Straying a bit there, but wanted to say that to define Clergy by 'you're trained to do that' - a phrase I have heard a number of times over the past fourteen years - is to both limit the involvement of the whole people of God (see last post for that rant) and to assume that somehow training might equip a person to lead. But more on that in a mo.

As for 'the way we dress'. I do tend to wear a clerical collar when on duty, which is most of the time, for worship I usually wear robes, not big flouncy stuff but traditional Anglican robes and a few bits that have worked themselves into usage (Cassock Alb, Chasuble) in the past few decades. I like robes because they point beyond me and my dress style (or lack of) and say that "this is the worship leader (or, as I prefer, 'lead worshipper')" without making a great statement about who the person inside the robes is. Hmmm, that might be a discussion for another post.... I wear a clerical shirt most of the time because it says that as a representative of the Church I am available to people and hopefully just reminds folk there are still a few of us involved in Church. On a purely pragmatic level it opens quite a few doors - metaphorically speaking, and even literally once when I lost a key - though some would argue it closes some too!
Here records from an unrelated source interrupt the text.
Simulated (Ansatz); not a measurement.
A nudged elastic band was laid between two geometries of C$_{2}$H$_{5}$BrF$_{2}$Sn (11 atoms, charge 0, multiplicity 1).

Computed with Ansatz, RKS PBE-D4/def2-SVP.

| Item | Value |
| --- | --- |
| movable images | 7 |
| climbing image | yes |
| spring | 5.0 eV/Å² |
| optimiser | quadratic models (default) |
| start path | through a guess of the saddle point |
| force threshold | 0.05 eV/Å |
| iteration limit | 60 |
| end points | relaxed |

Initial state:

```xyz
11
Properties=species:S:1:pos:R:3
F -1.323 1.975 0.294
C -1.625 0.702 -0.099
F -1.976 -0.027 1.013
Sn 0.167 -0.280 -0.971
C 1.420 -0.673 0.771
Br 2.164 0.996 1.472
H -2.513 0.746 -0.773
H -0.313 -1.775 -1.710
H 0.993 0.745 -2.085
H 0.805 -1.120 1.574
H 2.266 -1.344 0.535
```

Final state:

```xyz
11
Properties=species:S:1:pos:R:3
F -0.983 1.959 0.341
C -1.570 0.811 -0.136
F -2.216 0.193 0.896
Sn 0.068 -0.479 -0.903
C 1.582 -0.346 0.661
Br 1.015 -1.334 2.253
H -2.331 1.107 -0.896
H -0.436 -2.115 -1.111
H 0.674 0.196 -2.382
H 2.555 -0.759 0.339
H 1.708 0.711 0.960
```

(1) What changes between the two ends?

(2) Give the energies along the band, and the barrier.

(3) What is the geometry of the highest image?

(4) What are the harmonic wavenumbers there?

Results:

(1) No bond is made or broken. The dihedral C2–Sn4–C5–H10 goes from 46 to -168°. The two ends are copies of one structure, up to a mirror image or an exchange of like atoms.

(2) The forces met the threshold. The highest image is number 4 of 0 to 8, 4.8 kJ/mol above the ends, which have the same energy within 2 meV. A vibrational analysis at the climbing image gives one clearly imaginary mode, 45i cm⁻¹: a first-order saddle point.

But of course what really defines a minister, lay or ordained, is their calling from God. In the Anglican Church that calling has usually been tested, recognised and affirmed by the process of training, ordination and/or licensing. I do believe there is a place for Ordained ministry - my frustration is when Ordained ministers are seen as the only valid expression of Christian ministry. We definitely need to move beyond that one!

I hope this conversation will continue. I've still got lots of things I probably need to explain and plenty of holes in my argument and am always open to correction, debate, and every now and then a bit of a disagreement. Thanks for comments so far, here and on FB and Twitter - Keep the Faith, then share it around a bit!

Thursday, September 02, 2010

Excellent

Nice bit of ASBO Jesus

Taken from here... thanks ASBO...

The Vicar is dead.....Long live the Vicar!

On return from holiday I had lots to deal with, a pile of mail that was nearly as tall as me, various calls to respond to, and an update on all that had been going on in my absence. All good, or rather everything went well, though it had been extremely busy and very well covered by my colleagues.

In the week since I've got back though I have had a number of conversations where people have expressed disappointment that 'The Vicar' didn't do X or Y, or that Clergy haven't visited certain folk - despite the fact that I know I have extremely competent colleagues and very good lay pastoral visitors from all of the Churches who have handled things as well, if not better, than I ever could. It boils down to the erroneous belief that things are somehow more 'kosher' if a man (preferably a man in many cases, but that's another issue which I am not going to rant about today) with a 'dog collar' does it, be it opening fetes, visiting people or services in the Church.

The Church, if it is going to survive, must get beyond this idea that faith is done on their behalf by a person in a dog-collar! It's not unique to the C of E, but is prevalent in our structures and history, including the very job title - Vicar comes from 'Vicarious', which does mean 'on behalf of' - though the history of that title can wait for another time...

It is, though, both impractical and theologically lacking to expect one man or woman to 'be' and to 'do' the work of the Church. The Bible is quite clear that the body has many members, not just one, and that the only head of the Church is Jesus, not a bloke in a funny shirt who wears dresses on Sundays (or a woman in a funny shirt who may well wear dresses every day).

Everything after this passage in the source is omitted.